Silver is currently undervalued in the market, with prices ranging from $24 to $25 per ounce. While many people discuss the bullish case for silver due to potential price inflation, there is another important factor that is often overlooked—the looming supply shortage in the silver market.
One significant driver of this potential supply shortage is the growing demand for silver in the solar power industry. As the solar industry expands, the need for silver will increase significantly in the coming years. However, the current price of silver does not reflect this expected surge in demand.
Industry insiders are already aware of this situation. Gregor Gregersen, CEO of Silver Bullion Pte Ltd., mentioned the upcoming silver scarcities due to the rising demand for silver in photovoltaic (solar) applications during the Asia Pacific Precious Metals Conference.
In 2022, silver demand reached record levels across all categories, while mine output fell by 0.6%. This resulted in a market deficit of 237.7 million ounces, marking the second consecutive annual deficit. The Silver Institute described it as possibly the most significant deficit on record, noting that the combined shortfalls of the past two years outweighed the cumulative surpluses of the previous 11 years.
The trend of supply deficits is expected to continue as silver mine production has declined due to a lack of investment. It can take over 10 years to establish new mining operations, making it challenging to increase production in the short term.
On the other hand, the demand for solar power is growing rapidly, which will drive the demand for silver even higher. The International Energy Agency (IEA) predicts that investment in the solar power industry will surpass that in oil production in 2023.
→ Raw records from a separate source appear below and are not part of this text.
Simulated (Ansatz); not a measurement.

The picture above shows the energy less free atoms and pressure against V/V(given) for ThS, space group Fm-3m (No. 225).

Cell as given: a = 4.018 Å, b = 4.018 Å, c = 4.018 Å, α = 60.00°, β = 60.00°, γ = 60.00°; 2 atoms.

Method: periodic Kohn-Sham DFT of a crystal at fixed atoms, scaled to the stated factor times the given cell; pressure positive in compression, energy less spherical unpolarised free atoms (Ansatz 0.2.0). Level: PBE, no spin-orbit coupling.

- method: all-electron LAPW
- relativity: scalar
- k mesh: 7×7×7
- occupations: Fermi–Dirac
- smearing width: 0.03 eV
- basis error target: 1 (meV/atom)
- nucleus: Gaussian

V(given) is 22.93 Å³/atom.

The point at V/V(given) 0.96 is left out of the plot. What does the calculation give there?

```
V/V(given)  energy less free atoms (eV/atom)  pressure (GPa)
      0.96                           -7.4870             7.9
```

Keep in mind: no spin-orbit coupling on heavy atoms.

Silver is a crucial element in the production of solar panels due to its excellent electrical conductivity. Each solar panel requires a small amount of silver, but with the exponential growth of the solar industry, these amounts add up. According to research, solar manufacturers are projected to need over 20% of the current annual silver supply by 2027, and by 2050, solar panel production could consume 85-98% of the global silver reserves.
While some may argue that the industry will find alternatives to reduce silver consumption, the paper suggests that even with such efforts, demand will continue to rise. The photovoltaic industry is essentially recession-proof and is likely to receive ongoing support from governments worldwide, given the priority to combat climate change.
All these factors point to a rapid increase in silver demand with limited supply. Economic principles suggest that higher demand without a corresponding increase in supply will lead to price increases.
Currently, silver is undervalued compared to gold. The silver-gold ratio, which indicates how many ounces of silver are needed to buy one ounce of gold, is over 81-1. Historically, the average ratio has been between 40:1 and 50:1, and it tends to return to this mean over time. The ratio has even reached as low as 30-1 in 2011 and below 20-1 in 1979. When the spread gets wide, silver tends to outperform gold and experiences significant price surges.
Gregersen believes it’s only a matter of time before the mainstream media picks up on the dynamics in the silver market and reports on these developments. Therefore, now may be an opportune time to invest in silver while it is undervalued.
In summary, the impending impact of the photovoltaic industry on silver pricing cannot be ignored. As silver shortages become more evident, it is expected that mainstream media will report on these significant developments, leading to substantial price increases in the silver market. This presents an opportunity to buy silver while it is undervalued.